The Chronicle of Higher Ed has a piece on the ongoing tussle between quantitative economic historians and “historians of capitalism” over a recent spate of books claiming that slavery was crucial for the development of capitalism—especially The Half Has Never Been Told by Edward Baptist, but also Empire of Cotton by Sven Beckert.
First a disclaimer. I read Empire of Cotton and found it wonderful. Not every page convinced me, but the depth and sweep of the research was awe-inspiring, and the overall story (as I interpreted it, more on this in a moment) seemed right to me. I put down The Half well before I had read half. It was tendentiously written, with more concern for political performativity than argumentation, and it was obvious that Baptist was prone to error and exaggeration. The last thing I’m looking for in a history treatise is an unreliable narrator.
The main point I want to make here, however, is that the Chronicle serves us a false dichotomy, either a history informed by culture that explains the inner logic of capitalist development or a reductionist, statistically-driven exercise in model-fitting that adheres to a rather narrow conception of science. Either we infer from the sequence of events by which slavery in its later stages coevolved with capitalism the intrinsic necessity of that process, or we test counterfactuals to determine whether capitalism could have emerged in a hypothetical world in which slavery had never existed.
No and no.
The core problem here is reification, treating both slavery and capitalism as if they were discrete, homogeneous things instead of rather loose categories we assign to social and economic systems that differ across a multitude of dimensions. Would some form of capitalism have developed in the US and other countries without the contributions of slavery? Almost certainly. Would it look and feel just like the capitalism we have today? Almost certainly not.
From this perspective, Beckert’s superiority over Baptist is obvious. Baptist does argue that slavery was essential to capitalist development, while Beckert, if you read him carefully, doesn’t. In fact, Beckert’s story is one of constant improvisation and experimentation as the conditions for a global-scale market in textile inputs and outputs were painstakingly assembled. It not only could have happened in other ways; it did. And it is a mistake to read determinism into Beckert’s account of “war capitalism” (an unfortunate phrase), in which the use of imperial force and direct labor coercion were commingled with market formation, as if the entire history of trade embedded in force (the Vikings, anyone?) had never existed, and early modern capitalists could simply invent an economic order from scratch.
I’ll sign up as a loyal devotee of model-fitting and a student of the contingency of human history embedded in a cultural nexus.

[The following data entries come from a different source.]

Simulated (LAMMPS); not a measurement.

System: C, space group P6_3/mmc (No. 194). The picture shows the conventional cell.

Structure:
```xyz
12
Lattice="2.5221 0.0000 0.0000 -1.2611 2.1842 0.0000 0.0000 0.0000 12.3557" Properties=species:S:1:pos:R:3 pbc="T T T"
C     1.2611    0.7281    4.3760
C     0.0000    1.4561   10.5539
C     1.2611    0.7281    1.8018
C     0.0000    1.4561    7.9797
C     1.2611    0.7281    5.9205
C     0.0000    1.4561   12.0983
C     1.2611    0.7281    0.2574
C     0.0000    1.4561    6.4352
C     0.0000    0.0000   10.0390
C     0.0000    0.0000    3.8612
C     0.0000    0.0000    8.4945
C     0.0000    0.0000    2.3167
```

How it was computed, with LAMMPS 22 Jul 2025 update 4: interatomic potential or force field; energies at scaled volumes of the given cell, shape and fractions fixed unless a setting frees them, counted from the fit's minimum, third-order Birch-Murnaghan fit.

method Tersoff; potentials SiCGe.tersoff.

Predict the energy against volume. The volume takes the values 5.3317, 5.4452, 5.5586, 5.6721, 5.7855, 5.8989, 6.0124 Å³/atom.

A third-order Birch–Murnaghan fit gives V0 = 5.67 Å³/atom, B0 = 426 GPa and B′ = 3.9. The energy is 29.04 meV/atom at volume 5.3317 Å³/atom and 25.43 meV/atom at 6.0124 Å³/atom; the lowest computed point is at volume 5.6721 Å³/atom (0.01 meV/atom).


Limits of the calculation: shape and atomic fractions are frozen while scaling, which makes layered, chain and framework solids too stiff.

Incidentally, I’m struck by the willingness of people who should know better to defend Baptist. (The two examples of his methodological errors cited in the Chronicle piece are devastating.) My hunch is that this is a product of the “good begets good” heuristic, or more precisely its “bad begets bad” corollary. People have a tendency to think that if something is good it is good in all respects, and similarly if something is bad. Slavery is bad. Left historians want to argue that capitalism is bad. Therefore, showing that slavery begot capitalism demonstrates that capitalism is bad. Of course, logically it’s all nonsense: good can beget bad and bad can beget good, as they do all the time. If the purpose is historical understanding, however, the issue is not good or bad, but how and why.
2 comments:
It may seem unrelated, but this strikes me as one of the examples of how unfortunate it is that mid-Century academics chose Marxism over the American school of John Dewey and pragmatism.
Your point about reification and the errors arising therefrom is most apposite. Would that there was wider and better understanding of this.